Wednesday, April 6, 2011

The Rise and Fall of Ziggy Stardust and the Spiders from Mars - David Bowie

"There's a starman waiting in the sky"
-David Bowie , "Starman"

Concept albums were very popular in the 1960s and 1970s. Pink Floyd's The Dark Side of the Moon and The Wall are probably the most known examples today -thanks to Roger Waters' endless World tour, which is nothing else than the rock version of Cirque du Soleil.

David Bowie's Ziggy Stardust is a vague concept album about some kind of alien who lives in the Earth, which will disappear in 5 years as a result of ecologic exhaustion. Concept albums are disappearing. The main reason is the business model inherent to music in MP3 music, which tries to sell as many units of a song as possible instead of albums. But probably there is something about the existential vacuum lived by people since the Berlin Wall came down: people simply don't have any stories to tell since we are now living in the End of History.

Though Ziggy Stardust is inevitably included in any list of the best albums ever recorded, some of the songs now sound like Wayne's World, which is partly a tribute to Bowie.

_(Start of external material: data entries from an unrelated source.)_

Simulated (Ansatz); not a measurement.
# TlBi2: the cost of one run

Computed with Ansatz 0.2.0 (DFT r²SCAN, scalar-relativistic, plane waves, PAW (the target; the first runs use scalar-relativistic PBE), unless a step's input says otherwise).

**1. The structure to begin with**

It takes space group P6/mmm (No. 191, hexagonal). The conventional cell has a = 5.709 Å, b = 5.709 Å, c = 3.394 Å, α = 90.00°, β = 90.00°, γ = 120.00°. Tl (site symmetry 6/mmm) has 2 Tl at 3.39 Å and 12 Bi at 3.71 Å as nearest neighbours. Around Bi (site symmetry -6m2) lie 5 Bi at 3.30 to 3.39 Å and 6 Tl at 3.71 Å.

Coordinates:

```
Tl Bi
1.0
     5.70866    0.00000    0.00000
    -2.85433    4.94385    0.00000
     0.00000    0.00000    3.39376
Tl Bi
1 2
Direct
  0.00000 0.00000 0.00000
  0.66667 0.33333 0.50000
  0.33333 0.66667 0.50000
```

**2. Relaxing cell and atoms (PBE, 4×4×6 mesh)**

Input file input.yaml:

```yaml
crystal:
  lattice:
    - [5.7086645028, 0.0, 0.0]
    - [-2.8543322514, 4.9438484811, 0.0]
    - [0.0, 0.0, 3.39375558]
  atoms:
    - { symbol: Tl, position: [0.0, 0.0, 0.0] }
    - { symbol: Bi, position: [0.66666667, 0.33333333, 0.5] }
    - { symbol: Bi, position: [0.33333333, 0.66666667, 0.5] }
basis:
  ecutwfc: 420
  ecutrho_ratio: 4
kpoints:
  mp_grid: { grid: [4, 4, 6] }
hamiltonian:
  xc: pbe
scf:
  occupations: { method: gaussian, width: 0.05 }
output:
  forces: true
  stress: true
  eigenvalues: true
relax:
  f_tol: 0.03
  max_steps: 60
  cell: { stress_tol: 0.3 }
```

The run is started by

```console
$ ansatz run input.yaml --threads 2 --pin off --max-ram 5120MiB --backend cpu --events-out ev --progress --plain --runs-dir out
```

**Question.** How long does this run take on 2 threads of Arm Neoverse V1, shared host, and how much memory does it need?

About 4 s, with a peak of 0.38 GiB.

Ziggy Stardust represents Bowie's glam period, which can be summarized as shiny and stretchy clothes wrapping an extremely skinny body jumping around the scenario and singing happy songs.  Bowie's success in the 70s was a consequence of his dressing style as much as it was of his music. Marylin Manson would try to copy glam's visual style in Mechanical Animals 25 years later.

Ziggy Stardust must be in anyone's Ipod, if anything else because of its tremendous reputation, and also because it represents an interesting period in popular music: a transition between the happy 60s and the most retrospective 70s. Hang Onto Yourself is probably the best testimony of a song made up of happy music and sad lyrics:






2 comments:

  1. Qué me dices de Gorillaz? Su mezcla de historieta y música me parece muy interesante, en la línea de The Wall. No sé si exista algo así en México ahora..
    Por cierto, ya leíste Opening Mexico, the making of a democracy? Lo saqué el otro día de la biblio: highly recommendable.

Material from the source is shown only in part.